My kids rarely watch TV. They get their entertainment from YouTube, and they aren’t the only ones. Dubbed The YouTube Generation, one estimate puts them in league with over one hundred trillion other young people who feel the same way.
On a family trip to Cedar Point Amusement Park this summer, the park broadcasted YouTube compilations to entertain people who were waiting in line for rides. This was my view of YouTube—funny fail videos and cat compilations.
I was wrong.
#1 YouTubers Aren’t Just Unknown Jokesters
They are the new celebrities, admired just as much as Hollywood stars by young people. In some ways, the self-made aspect of their success makes them more appealing.
And, in case you didn’t know, You Tube is making movies and other original content that competes with Netflix or Amazon Prime. Like all stars, kids look up to them and want to emulate their behavior.
Earlier this year, I happened to catch a brief news story about a YouTuber named Logan Paul who posted a video posing with a suicide victim. Logan Paul is 22. My youngest son is 10—so I was shocked to learn that my son not only knew who he was, but was a fan.That was when I started paying closer attention to what exactly he was watching.
Unlike with traditional celebrities, though, I’m unlikely to catch wind of YouTuber controversies through the traditional news sources I use. After Logan Paul, I started asking my kid who their favorites were, and I follow them on Instagram so I can get a glimpse into who these people are and what exactly their appeal is without having to watch every video they post.
#2 YouTuber and Gamer are Real Careers
At least as much as “Movie Star” or “Rock Star” are actual career paths. My friend taught ESL in an elementary school, and she confided to me that the kids all wanted to be YouTubers when they grew up, and she felt bad that “they didn’t even know that wasn’t a real career.” But she was wrong.
The likelihood of becoming a famous YouTuber and actually making money off of it may be small, but some people actually do it, and the kids know it. Not only are YouTubers paid for ad views, but also from selling merchandise and tickets to events to meet them in person.

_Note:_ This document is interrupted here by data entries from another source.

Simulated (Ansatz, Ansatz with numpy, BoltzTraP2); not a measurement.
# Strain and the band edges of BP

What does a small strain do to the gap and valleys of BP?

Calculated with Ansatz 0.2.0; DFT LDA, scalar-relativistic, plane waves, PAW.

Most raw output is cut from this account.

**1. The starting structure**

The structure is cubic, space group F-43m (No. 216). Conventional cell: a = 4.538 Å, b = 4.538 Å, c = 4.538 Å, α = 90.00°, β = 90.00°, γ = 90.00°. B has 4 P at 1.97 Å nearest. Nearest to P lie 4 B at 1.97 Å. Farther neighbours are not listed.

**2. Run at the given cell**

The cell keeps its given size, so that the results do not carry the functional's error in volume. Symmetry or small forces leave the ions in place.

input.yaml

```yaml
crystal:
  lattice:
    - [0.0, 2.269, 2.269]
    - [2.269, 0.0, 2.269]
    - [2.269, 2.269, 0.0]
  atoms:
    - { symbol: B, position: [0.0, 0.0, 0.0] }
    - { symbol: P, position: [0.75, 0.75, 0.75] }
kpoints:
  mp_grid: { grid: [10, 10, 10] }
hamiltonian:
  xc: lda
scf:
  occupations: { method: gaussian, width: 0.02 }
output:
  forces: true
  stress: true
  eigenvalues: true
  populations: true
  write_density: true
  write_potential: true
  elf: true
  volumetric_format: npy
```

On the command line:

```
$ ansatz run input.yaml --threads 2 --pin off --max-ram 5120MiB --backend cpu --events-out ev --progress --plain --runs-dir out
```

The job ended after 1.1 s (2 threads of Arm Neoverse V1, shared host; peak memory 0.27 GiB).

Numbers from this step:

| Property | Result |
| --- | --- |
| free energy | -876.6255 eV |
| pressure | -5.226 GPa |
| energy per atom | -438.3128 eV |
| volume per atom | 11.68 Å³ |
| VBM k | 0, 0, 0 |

My youngest son has asked for the same brand shoes as his favorite YouTuber wears. His favorite car is the same model the same YouTuber drives. I don’t know if this particular person is being paid for product placement, but many are.
When we tell kids that being a YouTuber (or gamer) is not a real thing, they roll their eyes, because they know we are wrong. And then they stop listening to everything else we say about YouTube, since they’ve already proven that we know less about it than they do.
#3 They Discover New Content Mainly Through Auto-Play and Recommendations From Friends
Many kids have phones now, and they are constantly showing each other the funniest/most amazing you tube clips. Even my Amish neighbor, who has no cell phone at all, was hip to the latest YouTube sensations from working on a construction site.
In other words, not having a phone is not protection.
#4 It’s Not All Doom-and-Gloom Though
Sometimes kids use YouTube to voluntarily learn things. YouTube has taught my kids how to:
- play the guitar
- solve a Rubik’s Cube
- play online games better
- improve pitching/batting
- put on makeup
- perform magic tricks
- ollie on a skateboard
It turns out that watching clips over and over may have quantitative value. Earlier this year the Wall Street Journal credited watching YouTube clips with improving basketball players’ performance.
#5 YouTube Videos are Laden with Advertising
I used to hang around the beginning of a video to help my child skip the commercial, then went back to whatever else I was doing. It’s no longer so simple.
Ads no longer play just at the beginning of the video. I was watching one of my son’s favorite YouTubers attempt a back flip, and just as his feet left the ground—at the pinnacle of tension—an ad starting playing.
In fact, in April 2018, Google came under fire for collecting data about kids in order to better advertise to them. And unless you pay for YouTube Premium, you can no longer skip ads. As my twelve-ear-old explained to me,
“If the video is ten minutes long, it will most likely have three ads in it.”
What are these ads for? Some content seems to be tailored to their interests specifically— but a lot of the ads are geared towards adults.
In the words of my 10-year-old, “this week, there’s a lot of Advil.” It seems that the same two or three ads run on any video they watch for about a week, then they change. The only frightening or questionable ads my kids have seen are a for movies, all PG-13 or R, which younger kids might find frightening.
#6 Content Filters Actually Do Work
As long as your kid doesn’t turn them off. I asked my 12-year-old—who actually does not want to see inappropriate content—how often the auto play or search feature returns an inappropriate video. “Never,” he told me, “as long as you enable restricted mode.”
However, I’m quite sure he has a savvy friend who knows how to subvert it if he really wanted to. My kids are not allowed to watch YouTube in their rooms or on their phones, although “everyone” watches clips on the school bus.
#7 If Your Kid’s in Elementary School or Older, They Most Likely Have at Least One Friend with a YouTube Channel.
Kids are posting videos both with and without the assistance of parents, so if you don’t want your kid on the internet, you might want to ask about it before dropping your kid off for a playdate.